Research:Unique Devices/Other Possible Implementations

From Meta, a Wikimedia project coordination wiki
Jump to navigation Jump to search

Qualified Last Visited tokens[edit]

Proposal 1: qualified last access date cookie For all requests, we will set a qualified last access date cookie for the domain of the request (exp. 32 days) where qualified last access date is:

   <qualified last access date> ::= <method> <project> <language> <last_access_date>
   
   <method> ::= "desktop" | "mobile"
   <project> ::= "wikipedia" | "wikibooks" | ...
   <language> ::= "en" | "pt" | ...
   <last_access_date> ::= <date> (now)
   

Solves: s2, s3, t1, t2, m1, m2 Doesn't solve: s1, s4, m3 Todo

   check with App team if this could handle m3
   Ottomata talks to varnish people about setting cookies (e.g. Brandon Black)
   [nuria] by looking at the erb templates for vcl on puppet I'd say there is no problem, now code is ugly
   https://github.com/wikimedia/operations-puppet/blob/production/templates/varnish/text-common.inc.vcl.erb#L35

Pseudo code:

   # Count unique clients from t1 to t2 with qualifier q
   def count_unique_visitors(all_requests, t1, t2, q):
   requests = all_requests[ timestamp in (t1, t2) and qualifier == q ]
   unique_visitors = 0
   for request in requests:
       if request.last_access_date is None or request.last_access_date < t1:
           unique_visitors += 1

Existing browser session cookies[edit]

Fingerprinting[edit]

The request logs - our primary logs of traffic to the Wikimedia sites - contain, by default, the IP address, user agent and language variant for each request. This was used during the mobile sessions analysis in early 2014 as a way of extracting "unique client" information for reconstructing sessions, which is one of the possible use cases for unique client identification. Testing done during that study showed that the inclusion of user agents and language variants, on top of IP addresses, dramatically increased the granularity of the unique client IDS.

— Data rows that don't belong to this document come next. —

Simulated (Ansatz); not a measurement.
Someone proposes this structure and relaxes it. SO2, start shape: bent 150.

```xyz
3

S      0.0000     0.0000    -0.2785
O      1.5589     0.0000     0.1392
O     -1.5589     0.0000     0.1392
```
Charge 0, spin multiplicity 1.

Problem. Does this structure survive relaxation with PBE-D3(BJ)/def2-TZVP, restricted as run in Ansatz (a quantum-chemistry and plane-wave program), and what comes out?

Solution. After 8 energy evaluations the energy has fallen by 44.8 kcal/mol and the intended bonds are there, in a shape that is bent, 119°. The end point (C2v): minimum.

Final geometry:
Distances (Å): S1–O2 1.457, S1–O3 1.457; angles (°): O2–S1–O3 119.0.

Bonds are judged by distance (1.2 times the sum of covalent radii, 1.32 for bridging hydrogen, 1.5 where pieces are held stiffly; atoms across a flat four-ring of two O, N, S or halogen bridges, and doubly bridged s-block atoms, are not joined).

This approach has the advantage of not actually requiring any implementation work; we simply take information that is already present and hash it with an appropriate algorithm. The two primary problems with it are, first, that it requires us to keep around intact user agents and IP addresses - information we may want to scrub entirely, or extract value from and then discard.[1] In addition, it's simply not accurate for periods greater than 24 hours in duration, which is not sufficient for reasonable unique client analysis or fundraising analysis, although it might work for (some) session analysis.

Identifying tokens[edit]

Similar to fingerprinting (discussed above) we could provide a unique identifying token to each client, in the form of a cookie. This would be passed through as a new column in the request logs (or as an addition to an existing column).

In theory, this would allow us to handle all three sets of use cases: unique clients would be handled by the mere existence of the token, and the session analysis and fundraising use cases by it being associated with user requests. The problem comes with how to build in sufficient privacy protections. At its core, the idea is somewhat problematic: it would mean that a researcher could (in theory) trace all of a user's read actions within a period of time, if they knew that reader's ID. This is not behaviour we would engage in but it's behaviour we should note and protect against.

So, clearly we'd need some kind of opt-out mechanism. Do Not Track is a possibility, but the implementations vary from browser to browser, as does how that is transmitted to the server and what the default settings are.[2] Another way of doing it would be to set a "don't give me a unique ID" cookie instead, offering users the ability to request one: this would require additional engineering effort on top of building the token-distributing and saving systems.

Even with those protections, we'd still need an expiry limit on the cookie. If it is below 31 days, unique client counting on a month-by-month basis is impossible (a user would appear twice if their cookie expired halfway through the 30-day standard month). Making it greater than that, though, increases the privacy problems, and if we are setting a standard of "the cookie lasts as long as any of our use cases need it to", Fundraising's use cases would ideally have it last a year.

Hybrid approach[edit]

  1. For example, replacing exact user agents, with version information and browser plugins, with "[device] [os] [browser] [browser_major_version]", or replacing IP address with the country it geolocates to
  2. For a long time, DNT was the default for Internet Explorer. I'm not sure if it still is.